But on the flip side, Jonas is 5 years older, and about 50 pounds heavier. This is going to be my “matchup-to-watch”, if I may say so. If Milwaukee runs the pick-and-pop well enough, they could use Thon’s shooting ability to take advantage of Jonas’ foot speed on the perimeter. On the other end of the floor, Jonas could prove to be a matchup nightmare for Thon. If Maker can’t keep Jonas off the glass, the Bucks may have to put Henson on Jonas or resort to Greg Monroe. This could leave Serge Ibaka or another one of our bigs on the smaller Thon.

I can’t predict how this matchup will play out, or even how much of this matchup we will see (Kidd/Casey may cross-match Ibaka onto Thon, Henson onto Jonas, etc.), but it will surely be interesting. Both players can prove to be a handful when their respective shots are falling, and if one of them can get cooking early, they could really swing the series in their team's’ favor.

Fear the deers

Beyond Giannis, there are a handful of weapons at Kidd’s disposal. Sadly, one of the most dangerous weapons - Jabari Parker, hasn’t played a game since his ACL tear a few months ago. Injuries suck, even if it's a key player on the opposing team. As a basketball fan, it’s disheartening to see a young up-and-coming stud be sidelined consistently due to health issues. I’m hoping for nothing but the best for Jabari, and a swift recovery.

The Bucks were knocked for not having enough shooting, a la 2016-17 Chicago Bulls. Although they don’t have the 3-point prowess that invokes fear into other teams, like the Dubs, Rockets, Cavs, etc., they have just enough firepower to keep you on edge.

Mirza Teletovic is averaging 6 and 2 this season, but he is part of the fuel to firepower. He has that effect on other teams that’s tough to explain. He shares it with guys like Korver, Redick, Ryan Anderson, Bogdanovic, etc. He’s not going to have the ball in his hands for an extended period of time, but you cannot leave him open. He’s consistently moving without the ball, and just preying on a defender to fall asleep for a split second - so he can bang home an automatic three.

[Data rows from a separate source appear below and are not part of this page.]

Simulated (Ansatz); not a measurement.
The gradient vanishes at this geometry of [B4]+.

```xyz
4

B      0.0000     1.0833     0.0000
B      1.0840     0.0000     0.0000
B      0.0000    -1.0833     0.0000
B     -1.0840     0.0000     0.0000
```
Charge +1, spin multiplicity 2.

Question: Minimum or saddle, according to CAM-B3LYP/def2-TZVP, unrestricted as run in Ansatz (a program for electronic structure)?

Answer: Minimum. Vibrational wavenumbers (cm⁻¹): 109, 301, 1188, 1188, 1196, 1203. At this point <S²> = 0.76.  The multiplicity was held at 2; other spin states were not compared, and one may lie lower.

Beasley is a guy who plays much differently than Mirza but can be equally threatening. He plays much more with the ball in his hand, and he can fill it up in a heartbeat. There’s a reason why he was drafted so high back in 2008. The pure-scoring lefty has bounced in, out and around the league quite a bit, but he seems to be a nice fit in Milwaukee The Raptors are equipped to defend guys like this, but if they're not careful, I can see Beasley having a 15-point 3rd or 4th quarter, and blowing a game wide open.

I’ve always liked Tony Snell. He’s a grit-and-grind 3-and-D kind of guy. He’s 11th in 3P% among shooting guards, but he’s attempted way more than some of the guys on the inside of that group (Snell 355 attempts, Meeks [10th] 137 attempts, Afflalo [9th] 151 attempts). Snell won’t have the ball in hands for very long, but he’s a versatile defender who spaces the floor for the Bucks. When Giannis sucks 3 defenders into him on a ridiculous fast break, Snell is always running the break, ready to catch and shoot.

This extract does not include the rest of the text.